To be fair to the author of the article, economic systems have nothing to do with freedoms.
As for the immigrants, it's called corporate GLOBALIZATION, and it's working very well. The U.S. and Britain don't want other economies to do well, unless, that is, British and U.S. corporations have a very large foot in the door. Other large European countries, such as France, also play the Anglo game.
"economic systems have nothing to do with freedoms."
They don't? Tell a sweatshop worker in pure "free-market" loving Honduras or El Slavador how free they are.
It is the political system that creates the sweatshops, not the economic system.

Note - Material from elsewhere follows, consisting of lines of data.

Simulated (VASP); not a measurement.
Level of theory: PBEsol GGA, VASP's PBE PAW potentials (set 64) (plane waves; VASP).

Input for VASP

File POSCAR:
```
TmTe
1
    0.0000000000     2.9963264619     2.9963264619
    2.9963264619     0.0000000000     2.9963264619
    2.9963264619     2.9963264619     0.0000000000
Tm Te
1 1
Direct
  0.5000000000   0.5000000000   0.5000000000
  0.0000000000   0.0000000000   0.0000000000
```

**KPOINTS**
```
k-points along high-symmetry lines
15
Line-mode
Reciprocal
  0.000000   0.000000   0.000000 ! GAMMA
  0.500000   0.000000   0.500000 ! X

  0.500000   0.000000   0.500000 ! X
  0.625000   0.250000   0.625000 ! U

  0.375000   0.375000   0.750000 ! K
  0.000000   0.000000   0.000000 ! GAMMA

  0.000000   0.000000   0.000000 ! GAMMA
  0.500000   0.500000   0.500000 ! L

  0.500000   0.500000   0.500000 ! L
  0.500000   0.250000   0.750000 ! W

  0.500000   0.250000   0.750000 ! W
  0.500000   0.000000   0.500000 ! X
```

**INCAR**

Funny, I always thought it was the capitalist economic system that created the political system (that created sweatshops). Or am I wrong in assuming that (for example) the corporate structure of the United Sates determines how our political system works.
Budapest, Prague, Warsaw: only the country of the second capital was not allied with Hitler's Germany and the country of the first capital delivered an army to Hitler for fighting in the Soviet Union and actively participated in the holocaust. Poland's current government is pretty suspect when it comes to civil rights. The Czech Republic treats its Roma like we once treated Negroes. History is not easily eradicated simply by becoming members of the European Union.
Poland was not allied with Nazi Germany. It was invaded and occupied by Germany and the USSR.
Thousands of families in Britain are now having CCTV fitted into their homes so that the government can watch them. It's a new initiative to ensure parents don't do drugs, and do put their kids to bed on time.
I found people on one forum debating what is so wrong with having the government install CCTV in one's home, what do we actually have to hide? Incredibly, they think this is something that should be open to discussion, and one person said, well, they'll see me nude. That was his only objection!
To call the British complete fools would be far too complimentary. They're just pets kept by the people in government - they don't have the wit or the impulse to do anything. They deserve what's coming to them.
The French and the Germans kicked up a big fuss over Internet surveillance, the French wouldn't even accept just their politicians being monitored. The British? No protests - just deafening silence!
I assume that, at least, these are recovering addicts and/or convicted offenders, and this is done as an alternative to a detox center or incarceration, right?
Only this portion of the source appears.